I am comforted by the truth that this was never supposed to be my home. As believers, we are ambassadors! Think of a foreign ambassador and what they do! The US Ambassador to Kenya doesn't try to make the Kenyans live and think and act like Americans. No, they simply represent their country to the best of their ability. We represent the Kingdom of God with the help of the Holy Spirit. Sometimes that means we put in our 2 cents about moral standards, I certainly don't see why we can't because as light we brighten and as salt we enhance--our words of truth and wisdom can be great gifts--but most of the time I think being an ambassador is just going to mean we remember we are strangers, we don't expect to have a country at all like our own, we aim to hold true personally to the standards of our own King, and we offer luxurious gifts of grace and love from Him to anyone who will receive them.

I believe that the feelings that flare up inside when our moral standards are not agreed upon by the masses or the lawmakers comes from two things. One, we are feeling God's sadness that people are turning farther and farther from His touch and His wise parental guidance. It's hard to see our country which has been blessed as "One Nation Under God" slowly but surely make that last word taboo. It's heartbreaking when believers interpret the Word differently than each other and feel that they could not possibly be wrong. Christian values doesn't even mean the same thing to me as it may to you! That's because none of us are perfectly in sync with the heart of God. But on the issues that I know for sure break God's heart,  I am learning that these difficulties and disagreements should simply lead us to pray so much more, and make our grief over these things more of a vertical conversation rather than a horizontal one.

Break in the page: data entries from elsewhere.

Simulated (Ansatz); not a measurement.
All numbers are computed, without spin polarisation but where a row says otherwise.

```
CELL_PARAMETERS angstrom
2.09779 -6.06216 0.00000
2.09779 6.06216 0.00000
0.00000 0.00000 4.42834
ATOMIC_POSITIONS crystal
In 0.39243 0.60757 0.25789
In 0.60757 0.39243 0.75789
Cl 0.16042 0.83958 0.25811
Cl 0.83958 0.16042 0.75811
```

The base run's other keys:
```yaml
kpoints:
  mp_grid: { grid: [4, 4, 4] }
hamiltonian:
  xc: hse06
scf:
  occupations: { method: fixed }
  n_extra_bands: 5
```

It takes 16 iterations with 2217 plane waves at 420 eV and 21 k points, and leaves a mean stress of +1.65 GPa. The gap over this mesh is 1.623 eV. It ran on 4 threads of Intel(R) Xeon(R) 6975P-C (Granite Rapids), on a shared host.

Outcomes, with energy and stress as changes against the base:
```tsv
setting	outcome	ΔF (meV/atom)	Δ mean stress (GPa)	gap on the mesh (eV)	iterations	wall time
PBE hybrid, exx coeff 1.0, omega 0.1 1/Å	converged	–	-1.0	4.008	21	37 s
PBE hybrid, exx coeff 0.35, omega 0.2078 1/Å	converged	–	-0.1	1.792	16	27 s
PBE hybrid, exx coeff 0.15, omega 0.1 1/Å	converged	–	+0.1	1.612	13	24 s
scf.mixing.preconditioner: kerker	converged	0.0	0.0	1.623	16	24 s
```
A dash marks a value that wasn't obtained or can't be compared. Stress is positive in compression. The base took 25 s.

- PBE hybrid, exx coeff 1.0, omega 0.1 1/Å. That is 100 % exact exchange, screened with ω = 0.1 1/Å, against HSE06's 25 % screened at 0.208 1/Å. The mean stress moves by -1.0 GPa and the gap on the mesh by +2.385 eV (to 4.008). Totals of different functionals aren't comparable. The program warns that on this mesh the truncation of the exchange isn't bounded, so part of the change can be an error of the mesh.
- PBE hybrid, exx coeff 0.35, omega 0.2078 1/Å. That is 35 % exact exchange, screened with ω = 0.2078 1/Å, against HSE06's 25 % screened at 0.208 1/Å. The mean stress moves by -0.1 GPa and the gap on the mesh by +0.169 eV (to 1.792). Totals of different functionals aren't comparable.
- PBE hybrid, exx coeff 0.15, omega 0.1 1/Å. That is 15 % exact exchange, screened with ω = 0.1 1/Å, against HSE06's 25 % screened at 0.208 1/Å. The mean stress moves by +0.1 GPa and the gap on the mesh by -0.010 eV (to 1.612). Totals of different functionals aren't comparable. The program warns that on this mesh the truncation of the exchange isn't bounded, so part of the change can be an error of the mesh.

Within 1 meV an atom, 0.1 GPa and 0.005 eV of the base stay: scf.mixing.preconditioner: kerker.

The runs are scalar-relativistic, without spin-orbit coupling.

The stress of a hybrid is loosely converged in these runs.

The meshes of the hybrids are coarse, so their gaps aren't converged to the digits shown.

Two, I think we are upset because we're simply afraid. It is normal for a child to feel fear when they are not given boundaries, or when they live inside boundaries but all of a sudden no one else is enforcing their playmate's boundaries. When we feel the morality ship is starting to sink, we become afraid and insecure, because we see that the lack of boundaries is going to bring bondage and negative natural consequences instead of freedom and rewards, like we see in families where the parents refuse to discipline their children. When we feel afraid though, we must remember that this is not our home. We're not supposed to settle in comfortably and build a fort around our families, hoping to escape the consequences of the actions we were four square against. Its just like in a marriage or a tight knit community. Whether you like what a loved one did or not, you're likely going to have to suffer the effects of their choices right along with them, at the very least indirectly...and that makes us scared. And sure, angry, too. But we don't need to be afraid.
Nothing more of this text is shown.